California's two-and-a-half-year-old ban on the delicious fatty liver known as foie gras has come to a sudden end, as Eater SF is reporting. Napa chef Ken Frank, who along with a few other chefs had been trying to get the courts to recognize the infringement on interstate commerce that the ban represented, is declaring victory after a federal judge today ruled that the importing of of foie gras from out-of-state is perfectly legal. Frank plans to put the stuff back on his menu at La Toque tonight.

The Chronicle is confirming the news, likely also via a celebratory email from Frank, but details about the decision have not yet been released. As of October the U.S. Supreme Court had refused to hear an appeal of a federal judge's 2013 decision upholding the ban. In that case, the same argument about interstate commerce had been made. We'll update you as more details become clear.

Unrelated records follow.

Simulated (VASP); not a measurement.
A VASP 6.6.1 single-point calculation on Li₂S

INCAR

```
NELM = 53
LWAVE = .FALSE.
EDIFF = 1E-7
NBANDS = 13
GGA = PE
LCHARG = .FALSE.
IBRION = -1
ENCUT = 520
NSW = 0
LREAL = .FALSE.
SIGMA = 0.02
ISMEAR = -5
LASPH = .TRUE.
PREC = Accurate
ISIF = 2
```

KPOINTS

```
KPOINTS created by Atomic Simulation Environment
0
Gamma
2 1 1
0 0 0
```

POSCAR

California chefs who love the stuff, like LA's Ludo Lefebvre and SF's David Bazirgan (Dirty Habit), will be wasting no time serving it again. [Update: Here's where to find it tonight in SF.]

Even as the delicacy is losing favor in France, foie gras has gained a kind of underground cult status on the West Coast as a result of the ban, with chefs occasionally (and as recently as this week in SF) slyly adding some surprise foie to a dish as a "gift," therefore skirting the ban. The law, which passed in 2004 but did not take effect until July 2012, was effective in putting Sonoma's only foie operation, Sonoma Artisan Foie Gras, out of commission. However foie gras continues to be produced by New York-based LaBelle Farms and Hudson Valley Foie Gras.

Animal rights activists will no doubt to continue to battle this one out, but as many important food folks including Michael Pollan have pointed out, the factory farms in our country that create disgusting and inhumane conditions for millions of animals every day are a far more important target than the country's tiny foie gras producers — and some have also argued that ducks and geese, which don't have the same esophaguses or gag reflexes that we have, don't especially mind being force-fed.

So far there's only been one successful operation, in Spain, in which geese on a farm have been conditioned to believe they are wild, and therefore naturally overeat and fatten their own livers in preparation for migration, producing the only "humane" foie gras product. New York chef Dan Barber attempted to replicate this in the U.S., as he discussed in this TED Talk, but was unsuccessful.

From a personal standpoint, I like the more funky and flavorful pâté that comes from regular duck liver, or even chicken liver. And while I always appreciated the delicate, melty qualities of ultra-rich foie in great moderation, all moderation went out the window when the ban was looming back in 2012 (and I was writing for the now defunct Grub Street San Francisco), and chefs all over the Bay Area were doing ridiculously decadent all-foie tasting menus. See some examples of the pre-ban insanity here.

Expect Burger Bar's Rossini Burger, and Craftsman & Wolves' infamous Devil Inside muffin, to return tout de suite.

Update: Here is the full ruling from Judge Stephen Wilson, which states in part that "California cannot regulate foie gras products’ ingredients by creatively phrasing its law in terms of the manner in which those ingredients were produced." He ruled that there is, indeed, financial injury to the out-of-state producers of foie gras who lost all their California business. And he also invokes a 2002 ruling by the 9th Circuit (National Audubon Society, Inc. v. Davis) that allowed trappers to use certain banned traps and poisons because they were being done unjust economic harm by the ban.